[Beowulf] cluster softwares supporting parallel CFD computing

Greg Lindahl greg.lindahl at qlogic.com
Fri Sep 8 17:04:13 PDT 2006


On Thu, Sep 07, 2006 at 01:15:01PM -0600, Eric W. Biederman wrote:

> I agree.  Taking an interrupt per message is clearly a loss.

Ah. So we're mostly in violent agreement!

> Polling is a reasonable approach for the short durations say 
> <= 1 milisecond, but it is really weird to explain that you can tell a
> MPI application has failed to receive a message because it's cpu
> utilization goes up.  Polling for seconds on end is a very rude thing
> to do on a multitasking OS.

This is very true. You'll find that many MPI implementations now get
this right, for example I've seen OpenMPI has a policy where you can
tell it to poll for a short time and then call yield(). Our MPI has
this as the default. It's a compromise which doesn't hurt performance
that often.

> The problem from what I can tell is that latency is fundamental, and mostly
> an artifact of the card implementation.  We are quickly reaching the
> point we won't be able to improve latency any more.
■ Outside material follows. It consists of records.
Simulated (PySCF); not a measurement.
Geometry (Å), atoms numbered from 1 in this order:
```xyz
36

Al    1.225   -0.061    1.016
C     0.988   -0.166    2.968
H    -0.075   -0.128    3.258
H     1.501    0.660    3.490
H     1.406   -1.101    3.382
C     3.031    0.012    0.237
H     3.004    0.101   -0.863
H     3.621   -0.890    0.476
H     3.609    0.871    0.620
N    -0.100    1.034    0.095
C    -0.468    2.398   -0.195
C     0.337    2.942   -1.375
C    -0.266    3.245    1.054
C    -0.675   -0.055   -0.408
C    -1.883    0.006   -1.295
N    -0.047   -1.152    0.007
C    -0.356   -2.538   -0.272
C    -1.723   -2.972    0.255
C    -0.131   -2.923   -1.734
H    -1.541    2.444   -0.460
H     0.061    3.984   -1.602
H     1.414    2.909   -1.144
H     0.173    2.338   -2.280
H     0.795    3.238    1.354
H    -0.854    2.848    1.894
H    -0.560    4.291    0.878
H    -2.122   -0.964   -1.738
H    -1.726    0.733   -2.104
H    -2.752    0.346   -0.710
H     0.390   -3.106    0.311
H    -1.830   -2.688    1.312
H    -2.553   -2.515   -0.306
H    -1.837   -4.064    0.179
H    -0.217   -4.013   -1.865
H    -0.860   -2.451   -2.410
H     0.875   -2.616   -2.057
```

This is also very true. That's why we've moved on to attacking message
rate and short-message bandwidth. Good message rate at high core counts
is going to be even more important when we get 4 cores / socket.

You *can* get latency under 1 usec. But not much below 1 usec. And
while the T3E (everyone's favorite machine in hindsight) had shmem
latency down to 0.7 usec, its MPI latency was much higher.

> On the other hand it is my distinction impression the reason there is no
> opportunity cost from polling is that the applications have not been
> tuned as well as they could be.  In all other domains of programming
> synchronous receives are serious looked down upon.  I don't know why
> that should not apply to MPI codes as well.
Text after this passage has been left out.